Azure-Samples / azure-ai-vision-sdk

SDK for Microsoft's Azure AI Vision
MIT License
76 stars 46 forks source link

OCR to MS Word Document #44

Closed amehmood-pls closed 9 months ago

amehmood-pls commented 11 months ago

Hello, I'm uncertain if this is the appropriate repository to pose this question. I've been engaged in experimentation using the Azure OCR API (https://eastus.api.cognitive.microsoft.com/computervision/imageanalysis:analyze), which provides JSON output. Additionally, I've come across another Azure Skill capable of exporting the hOCR file. This has led me to wonder whether there exists a readily available skill or API designed to transform OCR JSON into a Word document? Thank you!

luzhang06 commented 11 months ago

Hi @amehmood-pls, thanks for raising this question. May I know why you need to convert OCR JSON output to Word? Can you please share a bit more on your use case?

amehmood-pls commented 11 months ago

Hello @luzhang06, Thanks for asking. The purpose I have in mind involves replicating the layout, allowing the reviewer to both assess and modify the OCR outcomes. This emulates the interface within the human-in-the-loop (HITL) setup. The sole distinction is my intention to provide the reviewer with a Word document that precisely mirrors the original layout.

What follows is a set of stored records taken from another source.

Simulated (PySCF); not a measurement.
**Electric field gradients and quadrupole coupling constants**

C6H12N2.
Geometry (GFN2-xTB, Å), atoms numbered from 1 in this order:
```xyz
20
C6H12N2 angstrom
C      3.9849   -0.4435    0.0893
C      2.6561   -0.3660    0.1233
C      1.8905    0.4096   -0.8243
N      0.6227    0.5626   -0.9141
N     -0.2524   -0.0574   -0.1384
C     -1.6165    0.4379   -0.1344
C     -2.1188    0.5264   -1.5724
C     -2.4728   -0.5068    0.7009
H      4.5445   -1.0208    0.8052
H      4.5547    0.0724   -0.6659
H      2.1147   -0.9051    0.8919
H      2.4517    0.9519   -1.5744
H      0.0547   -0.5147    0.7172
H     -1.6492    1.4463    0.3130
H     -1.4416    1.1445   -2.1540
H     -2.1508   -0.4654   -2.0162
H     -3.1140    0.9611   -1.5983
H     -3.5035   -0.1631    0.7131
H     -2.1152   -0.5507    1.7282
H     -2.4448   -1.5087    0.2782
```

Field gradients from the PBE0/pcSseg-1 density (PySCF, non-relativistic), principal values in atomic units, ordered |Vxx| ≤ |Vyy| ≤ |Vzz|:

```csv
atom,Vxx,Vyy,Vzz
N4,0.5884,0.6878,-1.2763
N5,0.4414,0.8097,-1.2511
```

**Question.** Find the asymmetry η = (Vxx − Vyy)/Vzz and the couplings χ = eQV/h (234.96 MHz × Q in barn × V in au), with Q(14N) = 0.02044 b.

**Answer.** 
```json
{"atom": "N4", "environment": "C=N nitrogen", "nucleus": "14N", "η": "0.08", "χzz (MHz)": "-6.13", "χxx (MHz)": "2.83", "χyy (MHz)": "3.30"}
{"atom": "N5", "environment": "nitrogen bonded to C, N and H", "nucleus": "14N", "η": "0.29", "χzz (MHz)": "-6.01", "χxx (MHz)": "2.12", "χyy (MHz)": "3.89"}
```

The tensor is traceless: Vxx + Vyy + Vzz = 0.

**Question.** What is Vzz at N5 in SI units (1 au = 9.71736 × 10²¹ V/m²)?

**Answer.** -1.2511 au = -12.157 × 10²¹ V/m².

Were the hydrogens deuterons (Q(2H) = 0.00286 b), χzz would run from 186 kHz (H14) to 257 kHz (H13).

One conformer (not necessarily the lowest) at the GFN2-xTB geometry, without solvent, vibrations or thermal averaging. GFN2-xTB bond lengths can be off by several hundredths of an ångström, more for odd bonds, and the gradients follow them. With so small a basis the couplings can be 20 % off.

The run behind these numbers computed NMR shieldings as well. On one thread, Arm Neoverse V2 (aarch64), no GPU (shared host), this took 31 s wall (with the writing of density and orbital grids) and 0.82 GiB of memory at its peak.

luzhang06 commented 9 months ago

Thanks @amehmood-pls! We don't have this capability available yet. For your scenario, since it's focused on document, you can consider using Azure AI Document Intelligence Layout model: https://learn.microsoft.com/en-us/azure/ai-services/document-intelligence/concept-layout?view=doc-intel-3.1.0. This will give you not only the texts, but also structures like paragraphs, tables, selection marks, titles, etc. Then you can write some code to output to docx based on the structure.